All-to-all setdiff on two numeric vectors with a numeric threshold for accepting matches

Question

What I want to do is more or less a combination of the problems discussed in the two following threads:

• Perform non-pairwise all-to-all comparisons between two

Answer 1

A vectorized beast:

D <- abs(outer(b_1, b_2, "-")) > 0.045

in_b1_not_in_b2 <- b_1[rowSums(D) == length(b_2)]
#[1] 1002.570  301.569

in_b2_not_in_b1 <- b_2[colSums(D) == length(b_1)]
#[1]   22.12   53.00 5666.31  100.10

---

hours later...

Henrik shared a question complaining the memory explosion when using outer for long vectors: Matching two very very large vectors with tolerance (fast! but working space sparing). However, the memory bottleneck for outer can be easily killed by blocking.

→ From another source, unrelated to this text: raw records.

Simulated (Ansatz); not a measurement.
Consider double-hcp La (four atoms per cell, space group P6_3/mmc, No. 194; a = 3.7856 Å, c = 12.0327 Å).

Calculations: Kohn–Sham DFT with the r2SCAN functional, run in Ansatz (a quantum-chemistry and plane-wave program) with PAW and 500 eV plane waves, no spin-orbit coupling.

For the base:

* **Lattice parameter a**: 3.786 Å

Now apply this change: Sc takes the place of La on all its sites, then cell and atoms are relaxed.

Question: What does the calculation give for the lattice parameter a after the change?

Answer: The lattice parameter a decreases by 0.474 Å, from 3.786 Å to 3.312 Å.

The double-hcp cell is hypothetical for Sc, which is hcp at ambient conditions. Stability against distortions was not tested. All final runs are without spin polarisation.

f <- function (b1, b2, threshold, chunk.size = 5000) {

  n1 <- length(b1)
  n2 <- length(b2)
  chunk.size <- min(chunk.size, n1, n2)

  RS <- numeric(n1)  ## rowSums, to be accumulated
  CS <- numeric(n2)  ## colSums, to be accumulated

  j <- 0
  while (j < n2) {
    chunk.size_j <- min(chunk.size, n2 - j)
    ind_j <- (j + 1):(j + chunk.size_j)
    b2_j <- b2[ind_j]
    i <- 0
    while (i < n1) {
      chunk.size_i <- min(chunk.size, n1 - i)
      ind_i <- (i + 1):(i + chunk.size_i)
      M <- abs(outer(b1[ind_i], b2_j, "-")) > threshold
      RS[ind_i] <- RS[ind_i] + rowSums(M)
      CS[ind_j] <- CS[ind_j] + colSums(M)
      i <- i + chunk.size_i
      }
    j <- j + chunk.size_j
    }

  list(in_b1_not_in_b2 = b1[RS == n2], in_b2_not_in_b1 = b2[CS == n1])
  }

With this function, outer never uses more memory than storing two chunk.size x chunk.size matrices. Now let's do something crazy.

b1 <- runif(1e+5, 0, 10000)
b2 <- b1 + runif(1e+5, -1, 1)

If we do a simple outer, we need memory to store two 1e+5 x 1e+5 matrices, which is up to 149 GB. However, on my Sandy Bridge (2011) laptop with only 4 GB RAM, computation is feasible.

system.time(oo <- f(b1, b2, 0.045, 5000))
#   user  system elapsed 
#365.800 167.348 533.912 

The performance is actually good enough, given that we have been using a very poor algorithm.

All answers here do exhausted search, that has complexity length(b1) x length(b2). We could reduce this to length(b1) + length(b2) if we work on sorted arrays. But such deeply optimized algorithm can only be implemented with compiled language to obtain efficiency.